Partly, the surprise at such swings comes from shortsightedness and ignorance, both by politicians and the public. After all, we live in an era of flavor-of-the-year fads and ten-second attention spans, combined with an utterly wretched academic knowledge of history and civics among most of the populace. The tawdry misadventures of Justin Beiber and the Kardashian women are more important than the national debt or Middle East policy for far too many people, and that’s just pathetic! Part of the problem is that each hapless-ignoramus vote, from some schlub or ditz who can’t even name the three branches of government, counts the same as each vote from those of us who can name every member of the Supreme Court and who actually study the issues.

Politicians of both–yes, both–sides pander shamelessly to that ignorance, and the fear that they can fuel as a result. Those evil bad guys are going to take away your welfare check (left), religious freedom (right), bedroom behavior (left), guns (right), clean air (left), kids’ education (both), privacy (both), money (both)! And there are just enough nuggets of worst-case scenario truth and slippery-slope potential in such fear-mongering to make it somewhat believable. Don’t think this isn’t by design either; elections have proven to be won that way for generations. The Republicrat monolith that spawned NSA domestic spying and quantitative easing (corporate welfare if there ever was) then plays both leftists, and conservatives like me, for the sucker, because of a lack of alternatives.

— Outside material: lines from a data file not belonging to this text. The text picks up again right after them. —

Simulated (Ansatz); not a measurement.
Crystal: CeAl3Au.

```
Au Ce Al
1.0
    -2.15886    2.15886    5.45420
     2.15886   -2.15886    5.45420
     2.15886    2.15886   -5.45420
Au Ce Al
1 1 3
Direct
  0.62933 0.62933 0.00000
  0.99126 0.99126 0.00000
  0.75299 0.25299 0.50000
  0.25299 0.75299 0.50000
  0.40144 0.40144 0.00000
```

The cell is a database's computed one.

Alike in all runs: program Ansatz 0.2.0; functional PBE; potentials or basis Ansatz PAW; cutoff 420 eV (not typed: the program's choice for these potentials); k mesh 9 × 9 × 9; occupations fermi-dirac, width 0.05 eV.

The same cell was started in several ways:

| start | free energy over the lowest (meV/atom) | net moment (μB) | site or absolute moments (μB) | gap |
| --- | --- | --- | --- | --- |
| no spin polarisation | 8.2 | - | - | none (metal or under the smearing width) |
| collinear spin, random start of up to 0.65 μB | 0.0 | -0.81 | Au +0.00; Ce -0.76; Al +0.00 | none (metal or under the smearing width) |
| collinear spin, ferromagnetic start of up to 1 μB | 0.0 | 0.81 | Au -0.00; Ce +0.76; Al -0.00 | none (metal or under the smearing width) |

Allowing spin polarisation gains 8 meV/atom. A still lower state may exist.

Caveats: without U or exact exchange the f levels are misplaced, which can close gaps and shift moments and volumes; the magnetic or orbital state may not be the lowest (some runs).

Does this mean a continual mandate for compromise? Perhaps, on some issues that are not binary and where compromise is possible–usually economic ones where budgeting lines can be drawn in between partisan preferences. Both sides have a history of offering profuse lip service to compromise until it means they actually have to give up something. For example, compromise can be done on social squabbles like so-called “gay marriage”–and here’s how. Civil unions are a middle ground between zero recognition and full advocacy. The middle is always best, right?–or so the few true centrists claim. [I obviously do not agree, and neither do my mirror images on the left.] However, the left flatly refuses to compromise on that issue, revealing itself as hypocritical when complaining that the right refuses to compromise on any issue. And so the no-recognition and full-“marriage” sides dig in because neither want to accept that middle solution.

[As an aside, yes, I put “gay marriage” in quotes deliberately and without apology, because marriage by definition cannot be anything but man-woman; yet somehow I am just centrist enough on this specific issue to support legal recognition of civil unions for those who are seeking benefits related thereto. In fact, there is a very solid Libertarian argument, rooted in a literal reading of the Constitution, for no Federal involvement or recognition of any sort of marriage.]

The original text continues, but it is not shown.